Proposed Salary Change for Victim’s Assistance Coordinator Draws Concerns from Pulaski Council

The Pulaski County Council wants more information before agreeing to a salary change for the victim’s assistance coordinator. During last week’s meeting, Prosecutor Dan Murphy explained that the position is funded primarily by federal grant money distributed by the Indiana Criminal Justice Institute.

“The problem with it is that the person that we have working under the grant, according to your matrix, is making one level of pay, and the federal government has made this person a supervisor at a different level,” he said. Murphy asked council members to take the victim’s assistance coordinator out of the county’s salary matrix, in order to comply with the conditions of the grant.

But Council Member Ken Boswell said that based on conversations between the county’s attorney and representatives from the Indiana Criminal Justice Institute, it was his understanding that the county still had ultimate control over the pay level. “There’s nothing in there that says that you have to pay them a specific wage,” Boswell said. “The county sets the wage, versus whatever their priority is, and it’s a reimbursable grant. The prosecutor puts in an anticipated wage to justify the grant, but this does no way establish the actual pay of the employee at the county.”

Murphy said the county can decide on the wage, but only until the grant gets final approval. “Based upon what we negotiated last summer, this is the grant that we came up with,” he said. “If you guys want to take over managing it and negotiating it, that’s fine with me. You can negotiate any levels you want. But once you do that, then you’re responsible for the documentation of it, too.”

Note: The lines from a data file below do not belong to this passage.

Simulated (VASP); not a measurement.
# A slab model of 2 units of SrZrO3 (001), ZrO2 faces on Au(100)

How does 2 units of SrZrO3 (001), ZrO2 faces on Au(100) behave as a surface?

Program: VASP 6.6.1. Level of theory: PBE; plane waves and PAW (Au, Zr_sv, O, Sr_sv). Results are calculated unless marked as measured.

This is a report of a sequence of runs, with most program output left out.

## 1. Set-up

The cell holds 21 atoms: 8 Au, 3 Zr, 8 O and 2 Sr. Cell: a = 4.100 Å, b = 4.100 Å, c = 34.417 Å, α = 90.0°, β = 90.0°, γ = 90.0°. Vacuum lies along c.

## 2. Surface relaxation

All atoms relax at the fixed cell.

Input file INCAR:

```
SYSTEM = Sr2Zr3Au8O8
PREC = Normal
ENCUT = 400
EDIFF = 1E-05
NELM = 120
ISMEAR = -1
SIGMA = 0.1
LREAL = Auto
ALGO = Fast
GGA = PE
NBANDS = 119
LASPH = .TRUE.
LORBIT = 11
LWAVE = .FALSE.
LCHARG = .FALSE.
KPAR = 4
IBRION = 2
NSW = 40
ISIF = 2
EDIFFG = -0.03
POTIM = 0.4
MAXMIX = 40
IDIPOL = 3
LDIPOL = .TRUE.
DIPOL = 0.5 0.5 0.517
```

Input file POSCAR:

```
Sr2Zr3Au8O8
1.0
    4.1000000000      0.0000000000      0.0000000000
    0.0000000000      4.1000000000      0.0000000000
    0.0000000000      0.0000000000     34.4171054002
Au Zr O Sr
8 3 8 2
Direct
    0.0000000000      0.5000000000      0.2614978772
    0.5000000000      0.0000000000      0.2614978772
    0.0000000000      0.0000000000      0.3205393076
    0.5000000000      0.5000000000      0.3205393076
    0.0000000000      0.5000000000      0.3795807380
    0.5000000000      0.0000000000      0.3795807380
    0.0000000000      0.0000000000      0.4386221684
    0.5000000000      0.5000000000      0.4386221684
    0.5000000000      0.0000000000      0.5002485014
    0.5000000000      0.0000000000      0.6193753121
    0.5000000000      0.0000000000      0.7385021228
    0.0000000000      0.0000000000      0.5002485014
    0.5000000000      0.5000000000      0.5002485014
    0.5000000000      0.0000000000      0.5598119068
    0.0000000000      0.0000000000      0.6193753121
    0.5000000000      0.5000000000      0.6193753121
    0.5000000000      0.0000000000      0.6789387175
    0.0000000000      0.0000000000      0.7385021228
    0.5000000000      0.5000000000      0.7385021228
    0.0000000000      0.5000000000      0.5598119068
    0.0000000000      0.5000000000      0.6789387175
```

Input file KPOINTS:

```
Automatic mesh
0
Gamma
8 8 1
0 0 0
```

In the end, council members voted to table the matter, until they could get more information from the county attorney, with Mike Tiede opposing the motion. “Why can’t we just get it done?” Tiede asked. “Get it done! It’s like $8,000, then we’re going to get $122,000, and then we get a person that takes care of people that have actually been robbed.”

Boswell responded that he was concerned with granting exceptions to the salary matrix for some county departments and not others.